Mark thinks with the low water fish got caught and taken home. Seems a possibility to me, too, but maybe we just didn't see fish through the water's tannic tone, nor hook many.
Mark caught a couple rainbows. I had a fish on for a moment that probably was another one, lost a small fish that could have been a sunny, and caught the smallmouth bass photographed below.
Mark uses a centerpin outfit and usually does pretty well with it. On a springtime occasion, he told me his river stints are practice for Pulaski. Recently, he was up there for steelhead. The news he has today is that fish have pushed upstream in numbers since the four days that yielded him one. (He also caught three resident rainbows, each about a foot long.) One of the guys he fishes with is fantastic at using plastic beads for the steelhead and caught only four. Mark said of his fish, "It made the whole time up there worthwhile."
My sympathies exactly. The last I fished steelhead, my son, Matt, and I went up there with fly rods in November 2015. I remember fishing only three days. On the first we kind of messed around after getting up there in the afternoon. The second we fly-fished with a guide, and Matt caught the only steelhead reported on the Douglaston Salmon Run the entire morning, a fish of about six pounds on some buggy-looking blue fly. The third day, I caught one about four pounds on an Estaz Egg imitation, Matt fought one that took off downstream, and I almost hooked another. Enough to make me want to go back.
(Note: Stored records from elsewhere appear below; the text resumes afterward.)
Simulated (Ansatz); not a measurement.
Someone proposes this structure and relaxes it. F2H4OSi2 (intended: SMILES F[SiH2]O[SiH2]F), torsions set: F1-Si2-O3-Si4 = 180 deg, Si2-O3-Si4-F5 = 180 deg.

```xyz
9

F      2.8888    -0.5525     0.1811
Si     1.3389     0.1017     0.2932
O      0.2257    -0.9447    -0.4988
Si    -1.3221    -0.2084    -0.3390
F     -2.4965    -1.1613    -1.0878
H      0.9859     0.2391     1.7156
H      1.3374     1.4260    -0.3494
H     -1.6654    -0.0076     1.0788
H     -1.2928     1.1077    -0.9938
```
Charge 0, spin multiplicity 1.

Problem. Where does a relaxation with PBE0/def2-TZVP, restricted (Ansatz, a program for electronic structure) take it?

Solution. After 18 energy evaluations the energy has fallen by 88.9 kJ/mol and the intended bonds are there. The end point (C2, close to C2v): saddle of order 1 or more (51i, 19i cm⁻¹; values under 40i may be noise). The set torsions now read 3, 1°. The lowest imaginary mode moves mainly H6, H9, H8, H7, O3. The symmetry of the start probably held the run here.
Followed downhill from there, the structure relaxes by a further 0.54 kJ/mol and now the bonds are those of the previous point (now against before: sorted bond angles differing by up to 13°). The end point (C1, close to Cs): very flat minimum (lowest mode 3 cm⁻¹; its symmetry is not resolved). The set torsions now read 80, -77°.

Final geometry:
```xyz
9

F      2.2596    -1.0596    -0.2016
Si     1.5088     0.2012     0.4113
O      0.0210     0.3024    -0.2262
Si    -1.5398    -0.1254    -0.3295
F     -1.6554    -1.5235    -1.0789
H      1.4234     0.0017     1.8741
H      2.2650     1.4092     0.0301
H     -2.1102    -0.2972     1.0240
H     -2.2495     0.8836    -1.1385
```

Beautiful warm day today. It's hard to believe it's over already as I write, but as I drove away from the river, the day felt full. I had given the fishing the sensible effort it required. I know these marabou jigs work. I've caught a lot of fall & winter trout on them. Mark with his egg sac under a float that positions so precisely in a pool is a little intimidating, because he seems to always catch more that way. But instead of succumbing to suckedness, I fished that damn jig as if it has the dignity it's proven to have. I was looking at pocket water that did have depth to it, for example. Instead of passing it up or fishing it half-assed, I fished every pocket thoroughly, as if a rainbow might be there that would hit. Or even a wild brown.
Instead, one of the pockets resulted in a smallmouth bass that had taken station, probably feeding. Had I not fished as confidently and thoroughly as I did, I never would have come across that fish. The mystery, though, is why am I not catching the rainbows? Last year, I caught them every outing this time of year. Water was pretty low then, too. At least I had that hit today, surely a rainbow, though I don't really know.
Before today with Mark, I fished the Flatbrook, where I really did not see many fish, and the North Branch yesterday, where I also saw relatively few fish compared to last year. Both places trout took interest in the jig. They followed. But none lurched ahead and struck as they did last year.